Them scored two UK hits in 1965 with “Baby, Please Don’t Go” and “Here Comes the Night”. The latter song and “Mystic Eyes” were Top 40 hits. Them came from Belfast and they were tougher than most. They played r’n’b with a bristling, raw edge. Fronted by Van Morrison you knew they meant business. There was a rasp in Morrison’s delivery that defined ‘hurt’ and ‘pain’, he was unquestionably the real deal.

This was Them’s debut release and it still sounds as vital as it did when it was released. Direct and hard nosed this is every bit as vibrant as the debut albums by The Stones, Who or Kinks. The potential is all here. Anger truly was the energy. Van Morrison quit the band in 1966 and went on to a successful career as a solo artist. Although Them had a short-lived existence, the Belfast group had considerable influence on other bands, such as The Doors.

https://www.youtube.com/watch?v=J0aHmMfZTEw

Them were together with The Rolling Stones and The Animals the greatest British R&B band in the 60’s, although they were very underrated. They played a raw and tougher blues than Rolling Stones and Animals. They had some hits like “Here Comes The Night”, “Baby Please Don’t Go”, “Gloria” and “Mystic Eyes”. Them (f. Van Morrison) had only two albums: “Them” and “Them Again”.

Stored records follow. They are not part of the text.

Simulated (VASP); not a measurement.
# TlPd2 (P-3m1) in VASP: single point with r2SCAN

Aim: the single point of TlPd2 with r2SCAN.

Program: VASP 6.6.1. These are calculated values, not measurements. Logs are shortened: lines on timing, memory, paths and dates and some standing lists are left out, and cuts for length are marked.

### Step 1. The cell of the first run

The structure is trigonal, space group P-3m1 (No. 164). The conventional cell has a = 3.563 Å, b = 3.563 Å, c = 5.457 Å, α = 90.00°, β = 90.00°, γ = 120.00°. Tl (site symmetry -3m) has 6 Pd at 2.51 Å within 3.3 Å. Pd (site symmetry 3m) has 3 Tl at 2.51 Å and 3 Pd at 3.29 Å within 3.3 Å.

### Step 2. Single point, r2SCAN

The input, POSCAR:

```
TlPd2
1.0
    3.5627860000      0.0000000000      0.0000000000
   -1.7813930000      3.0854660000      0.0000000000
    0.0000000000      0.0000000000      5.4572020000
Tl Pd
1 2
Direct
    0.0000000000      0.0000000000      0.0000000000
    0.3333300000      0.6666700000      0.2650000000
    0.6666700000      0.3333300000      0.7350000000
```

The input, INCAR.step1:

This album contains the hits and Morrison originals “Gloria” and “Mystic Eyes”, some blues standards and other wonderful songs like Morrison’s “You Just Can’t win” and “I’m Gonna Dress In Black” (reminds me of “House Of The Rising Sun”) Buy this album (and also Them Again) if you are a fan of the 60’s white R&b or if you are a Van Morrison fan.